Countries Archives: United States

Chicago Blues

“Chicago blues” developed in the early part of the 20th century during the “Great Migration,” when African-Americans from the south–including some from Mississippi who played Delta blues–moved to northern cities like Chicago in search of work. While early Chicago blues musicians played their acoustic guitars and harmonicas on street corners, South Side clubs (that mainly catered to African-Americans) invited them to perform inside and added microphones and amplification so large crowds could hear them; soon, North Side musicians and audiences “discovered” blues and a thriving, highly commercial scene developed. By the ’40s Chicago blues artists started using a broader array of scales in their improvising than their Delta blues ancestors, advancing the genre beyond its original manifestation as an electrified form of down-home Southern blues.

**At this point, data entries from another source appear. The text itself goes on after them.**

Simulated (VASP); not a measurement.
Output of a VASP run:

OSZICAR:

[Watch bass player WILLIE DIXON perform “Sittin’ and Cryin’ the Blues” in 1963 | Watch HOWLIN’ WOLF play “Shake It For Me” | Watch SONNY BOY WILLIAMSON play harmonica on “Nine Below Zero“]

Big Band Blues

BIG BAND BLUES/”JUMP BLUES”:
“Jump” blues took the basic spirit and rhythms of boogie woogie and transformed them into a popular style of energetic, highly danceable music. While some big bands of the ’40s and ’50s played songs in the the jump blues style, most jump blues ensembles were a bit smaller–six or seven performers, featuring just three horns, especially a tenor saxophone and a rhythm section, rather than sixteen or more performers in a big band–and therefore less expensive to hire at swing dances and at nightclubs.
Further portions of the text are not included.